Making better wordlists for elt: Harvesting vocabulary lists from the web using WebBootCat Simon Smith*, Adam Kilgarriff

Download 0.62 Mb.
Size0.62 Mb.
  1   2
Making better wordlists for ELT: Harvesting vocabulary lists from the web using WebBootCat

Simon Smith*, Adam Kilgarriff and Scott Sommers*

*English Language Center, Ming Chuan University

Lexical Computing Ltd, UK


In Taiwan, and other Asian countries, students of English expect and are expected to memorize a lot of vocabulary: MCU, for example, relies fairly heavily on vocabulary acquisition and retention in its teaching and testing resources. Oftentimes, lists of vocabulary items to be learned by students do not really belong to a particular topic, or fit it very loosely, because the items have not been chosen in a principled way.

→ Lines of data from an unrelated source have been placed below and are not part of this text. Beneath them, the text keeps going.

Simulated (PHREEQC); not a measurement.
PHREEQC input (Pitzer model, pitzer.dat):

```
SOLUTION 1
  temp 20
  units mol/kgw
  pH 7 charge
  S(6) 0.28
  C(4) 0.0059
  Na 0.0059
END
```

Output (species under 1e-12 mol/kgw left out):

The present paper reviews the arguments for incidental learning and direct learning of vocabulary in ELT, and shows how a web corpus builder (WebBootCat) can be used to build lists of words that are related to a particular topic in an intuitive and statistically principled way. A small number of seed search terms are used by WebBootCat to generate a corpus of texts on a given topic, and this corpus is searched to find vocabulary items which are salient to the topic.


For students of English in Taiwan, direct learning of wordlists plays a major role. It is clearly important which words are chosen to be on the wordlists, and which words are selected to be used in textbooks, if Taiwanese learners are to acquire language which is meaningful and useful.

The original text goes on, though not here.